Omar continues to look to the '70s for musical inspiration.


The Man

Label: Shanachie
US Release Date: 2013-06-18
UK Release Date: 2013-06-24

Though it’s fairly standard procedure these days for artists to circle around the sound of their influences before trying to fly off in their own direction, the English R&B singer Omar has been doing this for more than 20 years. Since the beginning, his music has been informed by ‘70s pioneers in R&B, reggae, and Latin music. His new album, The Man, sometimes sounds like Bilal’s recent album A Love Surreal. But Omar is less concerned with soaring off into new territory, and more interested in a firm beat and concrete song structures.

Omar put out his first album in 1990, and he’s sometimes considered a progenitor of the late ‘90s American neo-soul movement, though his breakout hit, “Nothing Like This”, didn’t contain much “neo.” With flecks of bossa nova guitar, smooth bass, and a light croon, it sounds like a male take on Sade. Omar also works more regularly than most neo-soul singers (the men at least): The Man is his seventh album in 23 years, meaning that he’s releasing music on a relatively regular schedule, unlike say, D’Angelo or Maxwell.

Omar shares Stevie Wonder’s interest in combining all strains of black music, if not his knack for sticky vocal hooks. (The two men have sung together in the past). Several talented friends help Omar step into his role as “the man,” including the bassist Pino Palladino, who worked on D’Angelo’s Voodoo album, and the singer Caron Wheeler, who concocted English neo-soul of her own in the late 80s (though the neo-soul term wasn’t used at the time).

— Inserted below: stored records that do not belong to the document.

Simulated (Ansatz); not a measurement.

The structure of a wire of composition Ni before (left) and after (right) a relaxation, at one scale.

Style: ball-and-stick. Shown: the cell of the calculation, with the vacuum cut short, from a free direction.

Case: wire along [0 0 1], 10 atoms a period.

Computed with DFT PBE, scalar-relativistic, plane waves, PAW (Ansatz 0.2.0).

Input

Most of The Man comes by way of a full soul band—plus brass and orchestration—which gives Omar plenty of sonic options. The album kicks off with a string-heavy incantation. “All at once I see something in your eyes,” sings Omar, before trailing off into a sturdy, layered funk vamp. The title track adds flutes, and the squeaks and squelches common on Brazilian pop recordings from the ‘70s show up on “Bully,” before the song develops a reggae rhythm. “High Heels” mulls over a riff that could be a distant, slower cousin to the motif from Parliament’s “Flashlight.” There’s even a hint of a programmed dance-floor beat on “When You Touch We Touch.”

Like India.Arie, Omar is a singer who focuses on the warm and the positive. This is evident even in his song titles: “I Can Listen”, “Treat You”, “I Love Being with You”. For another artist, “Fuck War, Make Love” could be an angry, political manifesto, but here it’s another piece of light funk. If things get bad, Omar’s the guy to find a silver lining.

The song Pino Palladino plays on is a love song built around a simple bass motif and Omar swearing his romance is one of a kind: “There's nothing like this / No one could ever have / What we have / There's nothing like this.” That power of love—to convince those in it that nobody has ever felt like this before in history—is similar to the power of pop. A good groove develops its own unique existence, even if it’s not so different from past grooves experienced by others. There’s plenty of other music like the music on The Man, but that doesn’t diminish Omar’s creation.